French politics was thrown into turmoil on Sunday after a centrist coalition led by President Emmanuel Macron lost control of parliament. It’s the biggest crisis of the 44-year old leader’s career. The most worrying bit is that a right-wing party, the National Rally (RN) won 89 seats (17.3%) – more than 10 times its haul from the last elections. 😳

RN is led by conservative, anti-immigration, Islamaphobe and holocaust denier, Marine Le Pen. 

France is the latest example of a political phenomenon that has been rampant of late: the rise of the right. In the last decade or so, partly as a result of the economic hardships created by the 2008 Financial Crisis, right-wing populists have accumulated a frightening amount of political power. Rather than address the political and economic systems’ inherent flaws, they use racism, xenophobia and blame the “woke mob”. It fires people up, but it doesn’t fix anything. We’ve seen it in SA too. 

But it has been particularly true in Europe. Out of 27 EU member states, 15 are governed by parties that are considered right-wing or centre-right, with values grounded in conservatism and deregulated, free-market economic principles. It’s a far cry from the social democratic order that had dominated European politics and raised living standards since the end of World War II.

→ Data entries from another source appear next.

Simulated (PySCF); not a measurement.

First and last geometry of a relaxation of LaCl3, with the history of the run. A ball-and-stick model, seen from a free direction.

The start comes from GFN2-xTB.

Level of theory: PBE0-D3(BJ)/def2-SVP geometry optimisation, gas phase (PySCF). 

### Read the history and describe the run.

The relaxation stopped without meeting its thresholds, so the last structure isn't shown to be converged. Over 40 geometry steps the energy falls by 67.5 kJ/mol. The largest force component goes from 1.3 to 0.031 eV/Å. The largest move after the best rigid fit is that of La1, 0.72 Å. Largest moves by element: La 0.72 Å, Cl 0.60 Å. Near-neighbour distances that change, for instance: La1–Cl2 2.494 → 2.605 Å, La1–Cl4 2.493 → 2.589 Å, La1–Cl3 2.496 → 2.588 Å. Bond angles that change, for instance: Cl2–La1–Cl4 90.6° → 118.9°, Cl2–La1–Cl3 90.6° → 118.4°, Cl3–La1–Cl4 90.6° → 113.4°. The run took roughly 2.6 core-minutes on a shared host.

So what’s next for France? Macron needs to work with the opposition to pursue his economic reforms and tackle crises in France’s health and education systems. But opportunities for common ground are slim: His government now faces two powerful opposition blocs led by politicians of the far left and far right, The Financial Times notes

It’s a common problem for coalition governments in fractured societies, and one we’ll be seeing more often here in SA. Let’s see if/how France will resolve it – and what we can learn.